Um. Danny won't pick up his phone or answer texts. It could be that his phone lost battery or something, I dunno. But he's a butthead.

While I was cleaning I had the strongest urge to go to the gym, but Danny should be home by six, which doesn't give me much time at all. I'll ask him to come with me when he gets home but I don't have high hopes. I wanted to ask him to bring home Chinese but he wouldn't answer his phone, like I said... and I guess Chinese before the gym would be really dumb anyway, right? Haha.

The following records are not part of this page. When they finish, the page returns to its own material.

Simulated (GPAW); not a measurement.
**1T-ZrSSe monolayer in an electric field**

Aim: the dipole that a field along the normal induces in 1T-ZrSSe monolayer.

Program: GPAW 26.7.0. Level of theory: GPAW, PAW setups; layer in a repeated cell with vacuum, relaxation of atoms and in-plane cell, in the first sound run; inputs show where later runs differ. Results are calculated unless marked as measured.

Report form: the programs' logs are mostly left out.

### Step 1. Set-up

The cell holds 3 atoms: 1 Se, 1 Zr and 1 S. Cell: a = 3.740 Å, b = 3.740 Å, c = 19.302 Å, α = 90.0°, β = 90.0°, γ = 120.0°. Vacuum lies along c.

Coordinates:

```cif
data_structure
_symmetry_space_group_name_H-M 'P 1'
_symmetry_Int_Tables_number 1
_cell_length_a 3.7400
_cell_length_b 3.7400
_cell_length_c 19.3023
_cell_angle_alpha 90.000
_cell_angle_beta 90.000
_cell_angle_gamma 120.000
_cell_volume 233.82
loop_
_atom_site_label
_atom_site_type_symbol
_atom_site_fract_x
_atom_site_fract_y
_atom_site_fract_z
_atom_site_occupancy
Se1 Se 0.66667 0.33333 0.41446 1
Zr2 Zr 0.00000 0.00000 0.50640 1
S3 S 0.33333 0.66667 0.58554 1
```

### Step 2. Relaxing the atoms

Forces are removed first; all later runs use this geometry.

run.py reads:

I should do schoolwork. I have a decent amount of time at the moment, which makes it easy to procrastinate. I did a little French today, I think it's due soonest... but I also need to rewrite my Writers' House piece, write my review on Between Trains (which was crazy, but I enjoyed despite not understanding it really), and work on my final exam for HONR239F (it's a take-home). There's also a group capstone paper in COMM. Most of this isn't due until December, mind you. I think French is due the 25th, but that's about it for this month.

There's work stuff but I don't feel like writing more. Blah.
karriezai: ([iron man] made of awesome)
Watching the new Chris Rock HBO special and..

I'm a little drunk so forgive me if this sounds at all racist...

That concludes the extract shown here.